[96683] in North American Network Operators' Group
Re: Interesting new dns failures
daemon@ATHENA.MIT.EDU (Stephane Bortzmeyer)
Mon May 21 15:18:02 2007
Date: Mon, 21 May 2007 21:15:39 +0200
From: Stephane Bortzmeyer <bortzmeyer@nic.fr>
To: Simon Waters <simonw@zynet.net>
Cc: nanog@merit.edu
In-Reply-To: <200705211857.07458.simonw@zynet.net>
Errors-To: owner-nanog@merit.edu
On Mon, May 21, 2007 at 06:57:06PM +0100,
Simon Waters <simonw@zynet.net> wrote
a message of 53 lines which said:
> PS: Those who make sarcastic comments about people not knowing the
> difference between root servers, and authoritative servers, may need
> to be a tad more explicit for the help of the Internet challenged.
Warning, the rest of this message is only for
Internet-challenged. They are probably uncommon in NANOG. For
instance, I cannot believe that people in NANOG may confuse the ".com"

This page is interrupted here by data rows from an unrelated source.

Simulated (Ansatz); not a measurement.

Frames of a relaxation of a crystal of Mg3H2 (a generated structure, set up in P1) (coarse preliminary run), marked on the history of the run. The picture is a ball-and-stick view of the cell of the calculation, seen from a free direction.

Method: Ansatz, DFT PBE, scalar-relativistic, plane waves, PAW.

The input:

name servers with the root name servers.
An authoritative name server is an official source of DNS data for a
given domain. For instance, ns2.nic.ve. is authoritative for
".ve". There are typically two to ten or sometimes more authoritative
name servers for a domain. You can display them with "dig NS
the-domain-you-want.".
A root name server is a server which is authoritative for the root of
the DNS. For instance, f.root-servers.net is authoritative for "."
(the root). You can display them with "dig NS ." (for the benefit of
the Internet-challenged, I did not discuss the "alternative" roots).